It's hard to find a city making a bigger noise on the dance floors of the world than Atlanta. From Usher and Lil Jon to OutKast, Atlanta is home to some of the biggest stars in hip-hop and R&B. Since the 1990s, though, the city has also nurtured a very different scene.
A tour of Atlanta's soul scene begins, oddly enough, in midtown, in the shadow of high-rise condos and generic office towers. Most of the people in the buildings probably have no idea they're a few hundred feet from the birthplace of Atlanta's independent soul scene. The Yin Yang Cafe opened its doors in 1994 in a former laundromat on a dead-end street. The club helped launch dozens of local artists — including India.Arie.
"We all felt like we didn't want to do what was considered regular R&B at the time," says Arie. "This was before anyone was saying 'neo-soul'. We knew that we wanted to have control and try alternative routes of getting our music out there."
Arie burst onto the national stage in 2001 — her debut album earned seven Grammy nominations. But when she started singing at the Yin Yang Cafe, she was just another songwriter with an acoustic guitar. Before long, Arie and some of the other performers got together to form an artists' collective called Groovement. Jamal Ahmad, the closest thing there is to an historian of the scene, was a member, too. He says the collective felt empowered, in part, by the legacy of the civil rights movement: "The civil rights movement instilled ... this sense of greatness among the young African-American community. Me being from Atlanta, that was something that always instilled in us. And through our parents, because they were part of that protest generation."
The music of Groovement members looked back to the classic soul singers of the 1960s and 70s, such as Marvin Gaye, Stevie Wonder and Donny Hathaway. But the Groovement artists also drew on the international sounds they heard on WCLK — acid jazz and new soul from Europe, and remixes from Japan. They brought all of those influences to the tiny stage at the Yin Yang Cafe.
Singer and songwriter Anthony David says the club was a hole in the wall that could barely hold 300 people. But it gave young musicians a chance to get up in front of an audience. "I didn't play music when I started going there," David says. "I would just go and watch the live musicians there. Over a period of five years, I went from not playing to playing, you know what I mean?"
David and Arie say indie soul drew packed houses to the Yin Yang. "It was like we were already stars. So we had an audience of people there. Singing the words to our songs. It was like you had music on the radio, and it really helped boost our confidence," Arie says.

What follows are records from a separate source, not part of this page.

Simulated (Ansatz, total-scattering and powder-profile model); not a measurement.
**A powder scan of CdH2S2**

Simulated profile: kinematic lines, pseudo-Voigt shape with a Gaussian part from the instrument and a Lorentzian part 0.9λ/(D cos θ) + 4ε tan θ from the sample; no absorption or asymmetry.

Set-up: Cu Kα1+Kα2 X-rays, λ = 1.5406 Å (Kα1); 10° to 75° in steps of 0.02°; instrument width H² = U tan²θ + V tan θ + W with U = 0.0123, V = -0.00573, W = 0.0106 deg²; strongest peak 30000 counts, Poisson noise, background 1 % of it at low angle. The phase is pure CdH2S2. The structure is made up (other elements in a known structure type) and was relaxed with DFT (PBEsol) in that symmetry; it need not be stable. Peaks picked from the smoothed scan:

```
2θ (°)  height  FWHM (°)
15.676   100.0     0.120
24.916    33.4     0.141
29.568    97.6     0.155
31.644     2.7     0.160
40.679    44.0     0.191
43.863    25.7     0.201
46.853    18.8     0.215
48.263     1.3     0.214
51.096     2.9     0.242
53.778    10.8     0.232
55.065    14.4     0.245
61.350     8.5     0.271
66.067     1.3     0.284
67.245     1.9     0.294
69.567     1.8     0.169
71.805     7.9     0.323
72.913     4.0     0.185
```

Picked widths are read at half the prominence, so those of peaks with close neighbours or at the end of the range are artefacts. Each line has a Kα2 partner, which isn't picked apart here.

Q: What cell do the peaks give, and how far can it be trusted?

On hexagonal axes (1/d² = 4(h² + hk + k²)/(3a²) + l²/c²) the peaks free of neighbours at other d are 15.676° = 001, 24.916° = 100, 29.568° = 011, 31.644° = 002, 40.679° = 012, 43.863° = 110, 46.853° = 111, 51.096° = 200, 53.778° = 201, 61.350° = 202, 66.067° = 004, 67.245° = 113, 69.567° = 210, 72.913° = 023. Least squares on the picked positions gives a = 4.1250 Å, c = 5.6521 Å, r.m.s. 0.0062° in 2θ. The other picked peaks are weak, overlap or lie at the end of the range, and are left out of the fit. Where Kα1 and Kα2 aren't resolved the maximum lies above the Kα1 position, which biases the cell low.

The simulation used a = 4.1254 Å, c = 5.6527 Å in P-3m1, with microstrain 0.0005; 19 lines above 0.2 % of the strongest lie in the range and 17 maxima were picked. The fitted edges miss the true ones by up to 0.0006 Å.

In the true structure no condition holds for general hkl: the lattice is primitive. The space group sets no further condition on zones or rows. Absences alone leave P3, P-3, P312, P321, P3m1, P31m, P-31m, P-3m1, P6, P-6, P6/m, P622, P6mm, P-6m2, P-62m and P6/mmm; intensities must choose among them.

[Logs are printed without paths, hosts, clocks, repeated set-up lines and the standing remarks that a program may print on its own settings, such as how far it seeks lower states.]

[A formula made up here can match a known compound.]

But inevitably, the new scene went through some growing pains. Ahmad and David quit the collective. Arie signed to a major label. And perhaps most painful of all, the Yin Yang Cafe closed — not because it wasn't successful, but because the landlord wanted to sell it.
DJ Kemit stood behind the turntables for hip-hop pioneers Arrested Development, and the Yin Yang's house band, the Chronicle. He says that when Yin Yang closed, "everyone was caught with their pants down, and looking around, like, 'where are we gonna meet?' How are we gonna do this?' "
Kemit says a few promoters put on occasional shows around town. But he says the scene lost its center, and a lot of artists retreated to the solitude of their studios. He says it went on like that for more than two years. But now, the soul scene in Atlanta seems to be rising from its own ashes — kind of like the city itself.
WCLK is playing more indie soul now. The room that used to be the Yin Yang re-opened as the Apache Cafe, and a handful of new clubs are presenting indie soul.
On Thursday nights, the jam session is at the upscale Harlem Bar, where a beer and a bottled water will cost you $12, and the kitchen serves fancy soul food until 2 in the morning. The most ambitious of Atlanta's new soul clubs is called Sugarhill. It's co-owned by Freddy Luster, who used to own the Yin Yang. Luster says Sugarhill is doing fine — though not quite as well as the hip-hop club he co-owns.
There's little doubt that Atlanta is a hip-hop town first and foremost, and that soul occupies a smaller niche. But to some, the intimacy of the Atlanta soul scene is one of its charms. Far from traditional music industry towns like New York and Los Angeles, singer Julie Dexter says artists here can afford to experiment: "Here people give you more of a chance to grow, get to where you're supposed to be. In New York, you gotta be where you're supposed to be before you can step out. Go and shed somewhere else. Atlanta is a good place to grow, develop, grow. Get your groove on. Find out what your voice is."
With a little luck, that voice will also resonate beyond Atlanta.